So, I've been a Daddy of 2 for a little over 2 months now and I've been meaning to blog about it and share what its been like because it is extremely different than having one child.
One of my favorite parts of having two children (besides the obvious joy of Amelia herself) is watching MJ grow into a big brother. When Amelia first entered his world, he had a really hard time handling it. MJ would either want to hug her or hit her there was no in between. Her ever looming presence in his world really threw him for a loop and he wasn't afraid (and still isn't afraid) to "verbalize" this in his actions.
However, despite the pain of a cranky, whiny, world-rocked toddler is this amazing little boy who is learning how to be a big brother. He truly cares for his little sister and loves her deeply. When she cries now, he tries to solve the situation by either playing the music on her swing, or giving her the pacifier I'm sure he still longs to put in his own mouth. He wants to hold her, snuggle her and tell her how beautiful and cute she is. Watching him interact at the level of big brother now is heart warming. Today he lovingly placed her pacifier in her mouth because she was a little upset. He had to be the one to get it and give it to her and it was not out of a "shut up, you annoy me" type spirit, but a deeply concerned loving response.
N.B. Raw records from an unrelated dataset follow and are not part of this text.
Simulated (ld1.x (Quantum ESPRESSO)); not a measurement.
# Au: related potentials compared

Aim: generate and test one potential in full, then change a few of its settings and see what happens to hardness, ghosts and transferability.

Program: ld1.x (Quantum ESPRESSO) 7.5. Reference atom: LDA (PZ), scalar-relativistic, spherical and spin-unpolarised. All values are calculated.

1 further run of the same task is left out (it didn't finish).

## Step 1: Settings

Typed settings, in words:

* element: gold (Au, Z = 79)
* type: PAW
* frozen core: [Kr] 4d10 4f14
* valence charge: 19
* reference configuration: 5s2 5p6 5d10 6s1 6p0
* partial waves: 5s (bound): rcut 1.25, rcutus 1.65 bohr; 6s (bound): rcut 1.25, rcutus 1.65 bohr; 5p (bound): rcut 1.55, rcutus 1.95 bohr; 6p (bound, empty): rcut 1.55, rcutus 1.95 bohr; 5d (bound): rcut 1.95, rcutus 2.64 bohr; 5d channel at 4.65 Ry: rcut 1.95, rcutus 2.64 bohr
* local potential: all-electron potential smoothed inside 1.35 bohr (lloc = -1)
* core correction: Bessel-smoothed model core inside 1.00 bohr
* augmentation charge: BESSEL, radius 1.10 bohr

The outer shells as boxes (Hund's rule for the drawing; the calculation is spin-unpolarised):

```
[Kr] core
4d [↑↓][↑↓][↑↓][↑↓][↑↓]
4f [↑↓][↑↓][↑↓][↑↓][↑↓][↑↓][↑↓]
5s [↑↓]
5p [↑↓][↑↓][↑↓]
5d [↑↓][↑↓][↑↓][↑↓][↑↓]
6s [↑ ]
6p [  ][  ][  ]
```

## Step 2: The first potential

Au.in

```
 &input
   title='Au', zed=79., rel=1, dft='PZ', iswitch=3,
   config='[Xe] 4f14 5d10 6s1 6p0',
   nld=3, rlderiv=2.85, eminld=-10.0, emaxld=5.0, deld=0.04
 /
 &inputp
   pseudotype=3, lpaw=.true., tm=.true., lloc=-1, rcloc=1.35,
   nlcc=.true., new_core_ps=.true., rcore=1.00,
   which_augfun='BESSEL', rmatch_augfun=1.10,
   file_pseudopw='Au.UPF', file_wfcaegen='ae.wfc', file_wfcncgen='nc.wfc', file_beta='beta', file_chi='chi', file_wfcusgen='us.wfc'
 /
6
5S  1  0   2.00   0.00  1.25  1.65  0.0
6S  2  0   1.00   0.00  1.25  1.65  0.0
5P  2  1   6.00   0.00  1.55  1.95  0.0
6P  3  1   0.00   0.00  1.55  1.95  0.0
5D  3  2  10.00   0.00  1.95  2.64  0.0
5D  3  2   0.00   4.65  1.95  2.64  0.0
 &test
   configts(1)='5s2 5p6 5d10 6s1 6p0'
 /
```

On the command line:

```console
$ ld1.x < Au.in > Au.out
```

Amelia is growing up fast too, she's now over 9 lbs, which to you that may still seem small, but to us as she was born with a wait just over 5 lbs, we are thrilled! She's alert and smiling and flirting now which is super fun and totally cute.
As I've been thinking about this blog, I thought to myself: what's different now that we have two kids? Below is what I find is different and may help anyone who's looking to go from 1 to 2 kids soon:
1. Sleep is harder to come by.- This one may seem obvious but my body totally forgot this type of sleep deprivation! You think you remember but...you don't. Now there is this horrible opportunity in the middle of the night that one kid will get up right after you put the other to bed...which has happened pretty regularly (more so in the beginning, but still it was intense).
2. You have more crap then ever to lug around.- Again, this may seem like a no brainer but a baby PLUS a toddler is like moving a house every time you step outside of your door...because now your diaper bag is twice the size, you have a large car carrier, and don't forget the giant stroller you need to put that carrier in to get more than 20 steps anywhere... plus the toddler has his/her toys in tow and in the winter everyone needs to be bundled appropriately...it's just a hot mess!
3. You can't get out the door on time.- When you have so much stuff to get out of the house forget setting a time and getting out on time...unless you learn to move within this new time frame and allow more space on the front end...which I've yet to learn. It always happens too that just as you're stepping out your door to the adventure awaiting the infant cries for something or the toddler remembers a forgotten toy or movie that is vital to their very existence and you know if you don't go and get it screaming may ensue, or at least crying and then their crying causes the infant to cry and all of the sudden your car is a cacophony of screaming and crying. So, you take the time to get that toy so as not to have the feeling of insanity that can be brought about by such a symphony of loving loudness.
4. Your Heart wants to explode.- This I don't think anyone can prepare you for. Each moment, even the craziness listed above is worth it all because of how deeply and richly your heart loves these kids. I serioulsy had no idea how much I could love a child until MJ and once that happened I thought either I couldn't love as much or the same as I do MJ any other living being...yet with a second child I love her just as much and in a completely different way! I look at my kids in awe sometimes and marvel at how much I love them. No other relationship is like a parent-child relationship. In fact if other people treated us the way our kids do sometimes...those relationships end but not in parenting. In fact we sadistically look forward to future torture if it means we have our kids with us to do the torturing! I can never explain how deeply I love my kids but man oh man do I ever love them!
My heart loves being a Daddy, I just can't get enough of it. Seeing MJ grow up and be a big brother and such a great little boy makes my heart sing. Having Amelia smile at me and coo at me makes my heart leap. I just love it so, so much! Hopefully this reminded you older parents of the joys of the good old days and reminded you younger, soon to be parents of how great a gift parenting can be. Lastly, let me say I couldn't and wouldn't want to do this with anyone but my beautiful wife Hilary! She's a great Mamma and a wonderful wife!
1 comments:
Oh I totally agree with every, single thing you highlighted in this post. I laughed at moving the house every time you go anywhere, (late as usual). I was kidding but sort of serious on Sunday when I told Michael that I think God gives extra blessings to people with two+ extra kids who actually MAKE IT TO church, let alone on time. Thanks for writing!